IT was a dilemma: the hardly ever serious Actis Dato at BMW Edge or the seriously promoted and popular Katie Noonan’s Blackbird Project at Hamer Hall, along with the boys from FGHR (drummer Daniel Farrugia, guitarist Leonard Grigoryan, pianist Luke Howard and bassist Ben Robertson) in the supporting role. As usual, I timed things badly, dropping in to hear the Italian antics, but leaving in a bid to catch FGHR. Bad move, because the half-hour interval at Hamer Hall began soon after I arrived.

Actis Dato (Carlo Actis Dato, sax and bass clarinet, Beppe Di Filippo, alto saxophone, Daniele Bertone, drums, Matteo Ravizza, electric bass) launched energetically into what might have been titled “Pantas del Fuego” (suggesting visions of flaming trousers, but billed as a northern Italian political song), which was loads of fun. With verve and vitality they set feet tapping, repeating rhythmic patterns and indulging in lots of pointing, jumping and hip shaking. Was there a screaming blowfly on stage?

A face-off began Perestroika, with the horn players folding their arms as they eyed each other in mock aggression. It seemed so full-on that I wondered whether they would ever vary the pace. In what might have been titled Che Guevara, the horns were in unison, the drummer did some pa rum pum pum pum, al la the Little Drummer Boy, and the guitarist seemed to make his presence felt.

Actis Dato seemed to be drawing on folk, gypsy and African influences, but the categories are irrelevant. It was racy and often raucous, but also beautifully melodic and engagingly rhythmic.

So, off to the Hamer Hall, where the interval was uneventful. Then, Katie Noonan’s Blackbird Project — the songs of Lennon McCartney — brought us 12 songs plus an encore, with Zac Hurren on tenor sax, Sam Keevers (who wrote the charts) on piano, Stephen Magnusson (is he everywhere?) on guitar, Brett Hirst on bass and Simon Barker on drums. They were all in suits — except Katie.

To put my cards on the table, and no discredit to Katie Noonan, but I’m not a fan of her voice, though many people seem to love its purity. The audience reaction seemed positive, but I wondered how fans of the original songs reacted to these interpretations. In Yesterday, Noonan’s voice was the only source of melody, which might have challenged some. And in the instrumental Norwegian Wood, Hurren seemed too abrasive and the arrangement too out there for such a beautiful song.

I began to warm to the project by the seventh song, Across the Universe, when Magnusson was (as always) magnificent and Noonan’s voice soared up with the special-effects smoke for the line “nothing’s gonna change my world”. And in Lennon’s In My Life, there was more guts and feeling to Noonan’s vocals, backed by great guitar.

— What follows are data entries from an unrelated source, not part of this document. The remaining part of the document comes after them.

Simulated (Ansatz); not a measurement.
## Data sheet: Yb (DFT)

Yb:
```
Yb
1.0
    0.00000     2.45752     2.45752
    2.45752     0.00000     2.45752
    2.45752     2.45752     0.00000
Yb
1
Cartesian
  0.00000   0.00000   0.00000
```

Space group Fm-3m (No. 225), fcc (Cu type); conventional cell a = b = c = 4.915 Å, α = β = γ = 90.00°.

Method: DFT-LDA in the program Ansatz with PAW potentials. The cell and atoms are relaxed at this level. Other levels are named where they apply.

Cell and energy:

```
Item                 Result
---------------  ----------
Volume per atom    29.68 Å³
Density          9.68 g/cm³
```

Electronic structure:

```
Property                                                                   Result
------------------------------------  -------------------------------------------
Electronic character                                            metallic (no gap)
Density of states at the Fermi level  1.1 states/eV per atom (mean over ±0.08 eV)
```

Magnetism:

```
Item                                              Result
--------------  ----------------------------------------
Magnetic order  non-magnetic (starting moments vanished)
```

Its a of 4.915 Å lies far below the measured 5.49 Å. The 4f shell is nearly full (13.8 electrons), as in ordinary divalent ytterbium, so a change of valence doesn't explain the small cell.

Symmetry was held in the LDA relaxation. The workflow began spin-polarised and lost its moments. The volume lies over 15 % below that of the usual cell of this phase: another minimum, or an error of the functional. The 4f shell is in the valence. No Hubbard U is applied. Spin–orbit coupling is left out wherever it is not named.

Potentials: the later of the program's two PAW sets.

When Noonan sang her favourite lyric — “Each one believing that love never dies, Watching her eyes and hoping I’m always there” — in Here There and Everywhere, accompanied by only guitar and bass, the result was most effective. What was happening? Some great solos in Fool on the Hill were followed by Noonan showing much more of the depth and power of her voice in The Long and Winding Road, ending with great expression in the line “lead me to your door”. Was I being won over?

In Eleanor Rigby there was heaps of energy, with variations in the timing and rhythm, Hurren going for it on sax and Magnusson standing for a solo before Noonan delivered some rapid-fire v0cals and sustained notes. The audience called for more and Katie Noonan returned to the stage with Brett Hirst for some vocal improvisation in I Will.

Can I say the concert ended on a high note? (Sorry). But I concede that I was more impressed than I expected. Let’s hear more of Noonan digging deeper into her vocal range.